This story is one I frequently hear in one guise or another. As often, this will be from from the line manager’s perspective, and the frustration associated with the inability of direct reports to undertake simple requests and complete straightforward objectives.
In such cases I will usually ask how sure they were that the other person understood what was being requested. Invariably they will be very quick to assure me that they were absolutely clear. When I then ask, as I usually do, how they know that, typical responses will be “well, it’s obvious what was meant” or “she said she was OK about it…” and so on. In virtually all situations there has been an assumption made – an assumption that you understand my request, or an assumption that I understand what you are requesting of me. Rarely it seems do we test these assumptions.

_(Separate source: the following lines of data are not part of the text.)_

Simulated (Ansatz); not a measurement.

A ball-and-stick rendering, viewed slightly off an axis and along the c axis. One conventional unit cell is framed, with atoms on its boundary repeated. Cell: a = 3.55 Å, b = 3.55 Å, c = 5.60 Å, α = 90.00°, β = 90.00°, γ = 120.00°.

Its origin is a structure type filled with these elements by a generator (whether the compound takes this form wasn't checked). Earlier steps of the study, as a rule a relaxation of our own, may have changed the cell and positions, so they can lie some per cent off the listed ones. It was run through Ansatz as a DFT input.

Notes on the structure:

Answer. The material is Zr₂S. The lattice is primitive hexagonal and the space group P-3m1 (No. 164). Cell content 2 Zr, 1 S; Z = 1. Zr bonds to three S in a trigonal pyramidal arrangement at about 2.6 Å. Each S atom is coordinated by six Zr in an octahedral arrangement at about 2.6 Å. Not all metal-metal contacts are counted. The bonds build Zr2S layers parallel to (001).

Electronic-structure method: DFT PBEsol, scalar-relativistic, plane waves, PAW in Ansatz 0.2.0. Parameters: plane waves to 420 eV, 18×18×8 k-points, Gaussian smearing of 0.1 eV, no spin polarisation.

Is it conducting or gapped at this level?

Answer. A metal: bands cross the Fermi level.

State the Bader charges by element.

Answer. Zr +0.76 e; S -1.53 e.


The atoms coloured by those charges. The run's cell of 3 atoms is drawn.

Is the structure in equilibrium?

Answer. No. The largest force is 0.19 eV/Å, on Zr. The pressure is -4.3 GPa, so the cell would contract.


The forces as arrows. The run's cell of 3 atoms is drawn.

Giving vague or unclear directions is terribly common in organisations (and at home!) – we all do it. There are various contributory factors at work:
- Some personality types are less likely than others to be detail focused or specific in their language. For example, research suggests that introverted types tend to be more specific in their communication than extraverts, who tend to be more vague.
- We may be busy
- We may assume that what was meant was obvious
Accepting vague or unclear directions or objectives is similarly common, and for similar reasons. In addition, if we have a personality that is keen to please, we may be more likely to accede to a request and to quickly get stuck in. If we are low in assertiveness we may be reluctant to ask for clarification or to admit we are unclear. Usually though, we make similar assumptions and assume we know what is meant.
So how can we overcome these assumptions and avoid the problems that result? What behaviours can we change?
- When you are giving a direction or setting an objective, be as clear as possible – ideally use SMART* goals to shape your request.
- Once given, check that the other person has fully understood what has been requested. Ask them to describe what they have been asked to do (in practice, this step often reveals gaps in understanding).
- Encourage your staff and colleagues to challenge you for clarification of objectives and requests.
- When you are being given an objective or direction, check with the person that you have fully understood what they mean. Repeat back what you understand has been communicated. Have them confirm or correct the request. If the person is vague use the SMART mnemonic to remind you of what you need to know.
- If the person has a habit of changing the goal posts, follow up the last step with an email confirming what has been agreed – it will probably help them too to become clearer in their communication.